Blockchain exchanges and traditional exchanges have been seen as polar opposites. That’s because blockchain exchanges are seen as a more open, community-focused option, but traditional exchanges are seen as relics of the old financial system, stuffy and opposed to blockchain technology and crypto.
It seems that this relation is going to change, as blockchain exchanges have finally begun to be strategic partners with traditional stock exchanges, which allow the blockchain exchanges to utilize their technology in their operations. Is it the future of blockchain exchanges?
There are a lot of disadvantages with traditional exchange platforms that blockchain technology and exchanges can fix. First of all, traditional exchanges are open at market hours, which can limit the trading activity of retail investors who might be busy during that.
Additionally, traditional exchanges usually have expensive and complex fee schemes for trading. This can also put off investors with less money from trading altogether.

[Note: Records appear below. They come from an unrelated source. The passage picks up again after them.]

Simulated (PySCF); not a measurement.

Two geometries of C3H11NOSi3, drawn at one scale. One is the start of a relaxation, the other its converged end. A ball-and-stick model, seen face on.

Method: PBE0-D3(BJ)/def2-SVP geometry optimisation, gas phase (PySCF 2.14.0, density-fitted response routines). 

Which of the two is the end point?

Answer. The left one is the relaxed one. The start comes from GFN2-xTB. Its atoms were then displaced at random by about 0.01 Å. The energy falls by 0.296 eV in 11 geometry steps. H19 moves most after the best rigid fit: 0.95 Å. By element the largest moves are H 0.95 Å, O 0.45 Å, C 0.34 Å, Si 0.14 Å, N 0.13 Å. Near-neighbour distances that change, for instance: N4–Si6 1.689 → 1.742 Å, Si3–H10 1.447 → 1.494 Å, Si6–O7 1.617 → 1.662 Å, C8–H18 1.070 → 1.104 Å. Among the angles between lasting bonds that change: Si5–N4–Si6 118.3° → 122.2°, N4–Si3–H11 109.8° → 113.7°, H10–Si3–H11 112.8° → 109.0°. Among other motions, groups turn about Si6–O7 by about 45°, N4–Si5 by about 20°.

Many traditional exchanges are still slightly out of reach for the more small-time retail investors who still want to get involved in trading. This is because many traditional exchanges don’t offer fractional purchasing, that is the act of purchasing a fraction of an asset. Rather, the user will be required to buy a certain amount of the asset or a single value of the asset.
Despite the innate advantages of blockchain-operated exchange platforms, there are still many benefits that can be gained through blockchain exchanges utilizing technology created by traditional exchanges.
Some traditional exchanges have developed trading systems that can be easily scaled as trading volume rises; with the exponential rise in the popularity of cryptocurrencies, ensuring scalability is essential to a cryptocurrency exchange’s operations. Additionally, these trading systems experience low down-time and have high resilience, that ensure a seamless trading experience.
additionally, there has been a widespread belief by many detractors that crypto exchanges are unregulated. By forming partnerships with traditional exchanges, crypto exchanges display legitimacy, and traditional exchanges would not agree to work with the specific crypto exchanges otherwise.
Finally, many cryptocurrency exchanges have faced issues of unethical trading. Meanwhile, traditional stock exchanges have systems in place that automatically survey any and all trading activity on their platforms. To compare, cryptocurrency exchanges have only recently begun to make use of these technologies to ensure ethical trading and to decrease the cost of surveillance operations, making crypto exchanges safer for traders.
The partnerships between traditional stock and asset exchanges and crypto trading platforms can help to continue a growing trend whereby cryptocurrencies are seen as a valuable, safe and valid asset for trading.